Anthony Hinckley

Along with his girlfriend and business partner, Lori Miller, Anthony Hinckley aims to run a business that makes a difference. Nowhere to Land opened in November 2012 at 414 E. Seventh St. It carries furniture, vintage items and more. It also has a free library. In May, Hinckley began a community food drive with other local businesses. People who donate at the store are entered into a drawing for a gift basket. The winner will be announced Aug. 1. For more about the shop visit nowheretoland.com.

What does Nowhere to Land mean?

It kind of fits our personalities—we're always kind of moving every couple years. And I think it also fits the store itself. It's just kind of a junk shop where a lot of pieces come in that have nowhere to land until someone buys them.

Do all the pieces and objects that you sell have a back story?

Some of the pieces have back stories because we kind of have to go everywhere to get our stuff, from flea markets and swap meets. We go to thrift stores; we put up ads; we'll tell people we'll come buy their junk. We get a lot of stuff from a lot of people that have moved on and are now, well, dead, basically. So some of the objects or some of the pieces definitely have back stories.

And you have handmade items too?

(Lori Miller) repurposes a lot of furniture. She makes notebooks out of old vintage record covers. She does everything from the magnets to ... book flowers. She'll take old books or old comic books, sheet music, maps, and then she'll turn them into flowers.

Why did you choose to have a free library?

We want to run a business, but we also want to try to uplift the community around us. ... we're both book lovers and we decided that one of the coolest things would be just to ... sell books. But then also have a free library for people in the community who just want to come by, who don't have too much money in their pockets but, you know, want to read a book.

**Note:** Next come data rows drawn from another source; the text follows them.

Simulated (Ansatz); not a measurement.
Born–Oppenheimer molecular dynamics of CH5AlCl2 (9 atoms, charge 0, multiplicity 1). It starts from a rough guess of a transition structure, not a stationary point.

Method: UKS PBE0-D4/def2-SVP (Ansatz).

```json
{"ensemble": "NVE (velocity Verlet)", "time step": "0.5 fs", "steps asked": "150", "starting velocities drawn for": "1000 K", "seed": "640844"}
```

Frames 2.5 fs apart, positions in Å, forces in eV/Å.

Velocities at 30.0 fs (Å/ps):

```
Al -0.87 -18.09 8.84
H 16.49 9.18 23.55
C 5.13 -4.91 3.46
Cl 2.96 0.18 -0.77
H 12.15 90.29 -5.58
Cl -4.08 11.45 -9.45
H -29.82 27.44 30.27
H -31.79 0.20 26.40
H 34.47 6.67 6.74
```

What prompted the summer food drive?

There's 110 businesses (in the Fourth Avenue Merchants Association.) My initial thing was to try to get every single one of the businesses on board and bring in at least 5 pounds of food a month (each). Because then we'd be bringing in over 500 pounds of food a month to the food bank, which I think is pretty freakin' amazing. But it's kind of been slow. May, we did OK. June was a bummer. My goal is to still try and get all the businesses on board with this.

Why do you feel like it's important for businesses to give back to their communities?

It's important for (business owners) to try to lift people up around them because then the whole community prospers. When you have a business, you put yourself in a position where I think you can do a lot more good. You can reach a lot more people. I mean, we can start a food drive out of my front door, but I honestly believe that doing it through a storefront, you're going to get a lot more attention.